Born on DRTV, Kidz Bop Shifts to Retail
Entertainment company Razor & Tie released Kidz Bop 5 on Feb. 24 to retail stores, but a double-CD version had been available since late December via a DRTV spot. The Kidz Bop series became the "best-selling kids music" brand in the nation, according to the company, by relying almost exclusively on DRTV sales when the product launched in 2002.
"We did not create a group and go out and tour," said Cliff Chenfield, co-owner of Razor & Tie. "What we did was make a 60-second spot."
The previous installment in the series, Kidz Bop 4, reached No. 14 overall on the Billboard charts, where it competed with mainstream music, Chenfield said. The brand sells 500,000 to 1 million copies per release, and Razor & Tie is producing two installments of Kidz Bop yearly.
Chenfield and his partner, Craig Balsam, conceived of Kidz Bop as a product that would fill a musical gap for children ages 7-12. Those children are too old for Barney-style "kiddie" music but young enough that parents are concerned about exposing them to adult pop music, Chenfield said.
For Kidz Bop, Razor & Tie records a group of kids singing pop songs with content acceptable for children. Kidz Bop is actually two products, one for retail and one for DRTV.

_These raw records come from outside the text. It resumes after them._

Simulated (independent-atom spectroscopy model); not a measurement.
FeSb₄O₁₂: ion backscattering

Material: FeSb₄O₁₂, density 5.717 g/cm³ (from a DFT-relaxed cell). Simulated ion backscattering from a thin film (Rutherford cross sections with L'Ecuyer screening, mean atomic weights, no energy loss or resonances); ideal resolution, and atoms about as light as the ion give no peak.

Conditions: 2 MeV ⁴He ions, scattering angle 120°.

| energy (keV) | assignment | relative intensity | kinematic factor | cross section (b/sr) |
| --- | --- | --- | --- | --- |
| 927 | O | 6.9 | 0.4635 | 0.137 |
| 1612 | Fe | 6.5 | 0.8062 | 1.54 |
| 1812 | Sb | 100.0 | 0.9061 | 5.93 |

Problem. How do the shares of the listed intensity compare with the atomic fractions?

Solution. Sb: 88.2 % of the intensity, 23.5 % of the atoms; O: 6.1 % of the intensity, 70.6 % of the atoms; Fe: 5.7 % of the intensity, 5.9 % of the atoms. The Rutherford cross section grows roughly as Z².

The DRTV product is a two-disc compilation available for $24.98, while the retail product is a single disc containing highlights from the DRTV product and available for $17.98. Razor & Tie focuses its DRTV media buys on cable channels with children's demographics including Nickelodeon, Cartoon Network and Toon Disney.
"With kids music, there's a couple key outlets," Chenfield said. "Those outlets can be expensive, and you have to get a strong response."
The DRTV campaigns have been so successful that they became less necessary as the popularity of Kidz Bop grew, Chenfield said. With a well-established brand, Razor & Tie needed less advertising volume for Kidz Bop and relied more on retail distribution through BMG.
When Kids Bop began in 2002, DRTV was a profit center, generating revenue for the brand, Chenfield said. Now, costs and revenue from DRTV are about even, and DRTV pulls in only 20 percent of revenue for Kidz Bop.
For Kidz Bop 1, Razor & Tie did a DRTV campaign for about seven months, Chenfield said. Now the DRTV runs generally two to three months.
Though they haven't been part of the marketing mix, brand extensions such as concert tours and television appearances could happen for Kidz Bop, Chenfield said. Nevertheless, it was through DRTV that Razor & Tie established the brand without radio play or MTV appearances.
"DRTV pays for itself," Chenfield said. "You really get to do this marketing without expending significant resources."